Security Principles

Security Principles

Well-Architected Framework

Key Security Principles

Three important principles for securing AWS architectures:

• AWS Shared Responsibility Model: Consider this model when determining how to apply security to cloud architectures
• Security Pillar of Well-Architected Framework: Use this to identify design principles that apply to your architectures
• Principle of Least Privilege: Always apply this when securing AWS resources

AWS Shared Responsibility Model

Note

Customer Responsibility: Security IN the cloud AWS Responsibility: Security OF the cloud

Customer Responsibilities (Security IN the Cloud)

• Customer data
• Platform, applications, identity and access management
• Operating system, network and firewall configurations
• Client-side data encryption and data integrity, authentication
• Server-side encryption (file system and/or data)
• Networking traffic protection (encryption, integrity, identity)

AWS Responsibilities (Security OF the Cloud)

• AWS foundation services
  • Compute
  • Storage
  • Database
  • Networking
• AWS Global Infrastructure
  • Regions
  • Availability Zones
  • Edge locations

“Security and compliance are shared responsibilities between AWS and our customers. AWS operates, manages, and controls security of the cloud.” Customer responsibilities include “selecting and securing operating systems that run on Amazon Elastic Compute Cloud (Amazon EC2) instances, and securing the applications that are launched on AWS resources.”

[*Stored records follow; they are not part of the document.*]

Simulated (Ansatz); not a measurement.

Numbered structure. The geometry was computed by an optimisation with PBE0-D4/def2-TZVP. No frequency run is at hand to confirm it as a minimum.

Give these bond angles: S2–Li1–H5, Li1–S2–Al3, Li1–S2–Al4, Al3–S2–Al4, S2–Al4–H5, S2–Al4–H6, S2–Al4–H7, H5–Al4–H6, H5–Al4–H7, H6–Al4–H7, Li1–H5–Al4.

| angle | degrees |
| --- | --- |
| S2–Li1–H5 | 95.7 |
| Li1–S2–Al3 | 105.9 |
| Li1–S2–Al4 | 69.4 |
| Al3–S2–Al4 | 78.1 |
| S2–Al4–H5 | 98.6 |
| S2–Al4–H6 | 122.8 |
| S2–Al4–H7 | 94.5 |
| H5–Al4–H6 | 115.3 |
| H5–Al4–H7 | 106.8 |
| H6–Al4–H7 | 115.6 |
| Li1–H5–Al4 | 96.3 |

Security as a Well-Architected Framework Pillar

Security is one of the six pillars of the Well-Architected Framework. The other pillars are:

• Operational excellence
• Reliability
• Performance efficiency
• Cost optimization
• Sustainability

The framework provides best practices and design guidance across each pillar to help make choices and review existing architectures. You can use the AWS Well-Architected Tool to implement best practices and access current AWS best practices on-demand.

Design Principles for the Security Pillar

Strong Identity Foundation

Implement the principle of least privilege and enforce separation of duties with appropriate authorization for each interaction with AWS resources. Centralize identity management, and aim to eliminate reliance on long-term, static credentials.

Data Protection

Protect data in transit and at rest. Classify your data into sensitivity levels, and use mechanisms, such as encryption, tokenization, and access control, where appropriate.

Defense in Depth

Apply security at all layers. Apply a defense-in-depth approach with multiple security controls to all layers (edge of network, VPC, load balancing, every instance and compute service, operating system, application, and code).

Additional Design Principles

• Keep people away from data: Use mechanisms and tools to reduce or eliminate the need for direct access or manual processing of data
• Maintain traceability: Monitor, alert, and audit actions and changes to your environment in real time
• Prepare for security events: Have incident management and investigation policies and processes that align to organizational requirements
• Automate security best practices: Create secure architectures with controls defined and managed as code in version-controlled templates

User Permissions and Access Control

Implementing a strong identity foundation involves using policies to grant or deny access to AWS resources. For example:

• John can read, write, and delete objects in S3 bucket 1
• John can only read objects in S3 bucket 2
• John is explicitly denied access to a specific Amazon DynamoDB table

Principle of Least Privilege

Tip

Best Practices for Least Privilege

• Grant only the permissions that are required to perform a task
• Start with a minimum set of permissions
• Grant additional permissions as necessary
• Revoke unnecessary permissions

“This means granting only the permissions that are needed to perform a task. It’s more secure to start with a minimum set of permissions and grant additional permissions as needed.”

When creating access policies:

• Determine what users need to do
• Craft policies that allow them to perform only those tasks
• Create policies for individual resources that identify precisely who is allowed to access the resource
• Allow only the minimal permissions for those users

Data Protection Through Encryption

Protecting Data in Transit

“Data in transit is data that is actively moving from one location to another, such as across the internet or through a private network.” Use cryptographic protocols like TLS to protect data while it’s traveling between networks or being transferred from local storage to cloud storage.

Example: Encrypting pictures as they are uploaded to a cloud service using TLS to ensure privacy of the transfer.

Protecting Data at Rest

Client-Side Encryption

“Client-side encryption provides end-to-end protection for your object, in transit and at rest, from its source to storage.” The client encrypts data before sending it and retrieves encrypted data to decrypt for use.

Example: Encrypting data on a mobile device to ensure data is scrambled and isn’t accessible to unintended users if the device is lost or stolen.

Server-Side Encryption

“With server-side encryption, data is encrypted before it’s stored.” The server encrypts data when storing it and decrypts data when requested.

Example: Amazon S3 provides server-side encryption, encrypting data at the object level as it writes to disks in AWS data centers.

This section established the fundamental security principles for AWS cloud architectures, emphasizing the shared responsibility model, Well-Architected Framework security pillar, and the critical importance of implementing least privilege access controls with proper data encryption strategies.